Help > Indexes > Indexing Rules > Spider Rules

Spider Rules

An index of a website contains a set of rules that instruct Perceptive Enterprise Search what to index, and how to navigate the website. Spider rules can be one of the following:

Adding a Starting URL

  1. Select Spider Rules for the index in which you wish to add a Spider Rule. If Spider Rules is not visible this is most likely due to the index being configured as a "File System" index. You cannot add Spider Rules to a File System index.
  2. Click New Starting URL. The Perceptive Enterprise Search Spider URL Wizard will appear.
  3. Enter the URL for the website you wish to index. The URL should be formatted like http://www.lexmark.com. Click Next.
  4. Select the crawl depth for the website. The crawl depth indicates how many links from the starting URL to follow. A link on the starting URL is considered to be level 0. A document linked to from the starting URL is level 1, and so on. Click Next.
  5. If a site map for this site is found, you will be given the option to have the Perceptive Enterprise Search Spider crawl the website to the depth specified in the previous step or to use the site map. If you choose the site map option all URLs listed in the site map will be indexed (this will set the crawl depth in the spider rule to -2). Select an option and click Next.
  6. Review the information. If you wish to make any changes click Back. Once you are satisfied with the settings click Finish to add the new Starting URL.

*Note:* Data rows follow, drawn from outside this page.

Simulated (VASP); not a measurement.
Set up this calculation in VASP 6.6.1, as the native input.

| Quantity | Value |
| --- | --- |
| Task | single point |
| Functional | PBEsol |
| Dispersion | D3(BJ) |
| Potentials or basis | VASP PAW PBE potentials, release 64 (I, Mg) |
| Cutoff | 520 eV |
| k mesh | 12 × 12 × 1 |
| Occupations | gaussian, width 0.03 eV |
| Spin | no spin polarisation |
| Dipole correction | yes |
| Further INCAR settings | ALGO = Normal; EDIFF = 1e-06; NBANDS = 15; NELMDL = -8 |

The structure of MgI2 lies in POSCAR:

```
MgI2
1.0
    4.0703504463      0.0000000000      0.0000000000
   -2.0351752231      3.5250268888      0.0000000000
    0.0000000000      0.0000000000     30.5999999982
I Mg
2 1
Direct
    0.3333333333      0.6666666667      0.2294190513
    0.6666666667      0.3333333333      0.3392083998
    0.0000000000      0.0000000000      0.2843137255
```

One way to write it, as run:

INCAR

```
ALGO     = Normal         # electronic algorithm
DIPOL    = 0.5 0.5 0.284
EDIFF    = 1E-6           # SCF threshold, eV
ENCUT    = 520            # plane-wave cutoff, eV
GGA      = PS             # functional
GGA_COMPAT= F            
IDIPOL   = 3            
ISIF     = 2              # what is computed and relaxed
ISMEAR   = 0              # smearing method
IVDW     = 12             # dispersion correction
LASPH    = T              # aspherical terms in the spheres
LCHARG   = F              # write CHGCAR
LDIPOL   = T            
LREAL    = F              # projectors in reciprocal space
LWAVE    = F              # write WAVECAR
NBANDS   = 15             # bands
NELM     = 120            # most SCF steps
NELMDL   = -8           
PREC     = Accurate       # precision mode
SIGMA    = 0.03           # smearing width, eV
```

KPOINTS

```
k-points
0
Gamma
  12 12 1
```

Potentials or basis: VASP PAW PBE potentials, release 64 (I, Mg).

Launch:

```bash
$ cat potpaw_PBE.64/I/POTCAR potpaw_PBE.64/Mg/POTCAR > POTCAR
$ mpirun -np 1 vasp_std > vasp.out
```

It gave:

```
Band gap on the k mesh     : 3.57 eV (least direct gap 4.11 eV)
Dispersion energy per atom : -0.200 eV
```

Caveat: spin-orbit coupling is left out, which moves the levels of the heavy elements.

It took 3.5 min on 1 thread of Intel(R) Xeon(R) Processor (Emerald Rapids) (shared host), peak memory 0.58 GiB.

Adding an Exclusion Filter

  1. Select Spider Rules for the index in which you wish to add an exclusion filter. If Spider Rules are not visible this is most likely due to the index being a configured as a "File System" index. You cannot add Spider Rules to a File System index.
  2. Click New Exclusion Filter. The Perceptive Enterprise Search Spider Filter Wizard will appear.
  3. Enter a pattern that will match the URLs you wish to exclude from the index. For example, to exclude all files under "/sitemap/", enter */sitemap/*. Click Next.
  4. Review the information. If you wish to make any changes click Back. Once you are satisfied with the settings click Finish to add the new Exclusion Filter.

Adding an External Domain

  1. Select Spider Rules for the index in which you wish to add an external domain. If Spider Rules are not visible this is most likely due to the index being configured as a "File System" index. You cannot add Spider Rules to a File System index.
  2. Enter the external domain which contains web pages that should also be crawled and indexed. Click Next.
  3. Select the crawl depth for the external domain. The crawl depth indicates how many links from the external link Perceptive Enterprise Search will follow. Click Next.
  4. Review the information. If you wish to make any changes click Back. Once you are satisfied with the settings click Finish to add the new Exclusion Filter.

Note: If you have access to the HTML source of a website you can control the content the spider indexes within a HTML file. The spider will index content from the top of the page until the first <!-- ISYSINDEXINGOFF --> HTML comment, and only start again if it finds a <!-- ISYSINDEXINGON --> comment. It can be switched off and on as many times as needed, and doesn't affect the page's display. In this way sections of the page can be excluded from indexing, and therefore will never be found as a hit on that page. Prime candidates are headers, footers, navigation panels, adverts, etc., which appear on every page.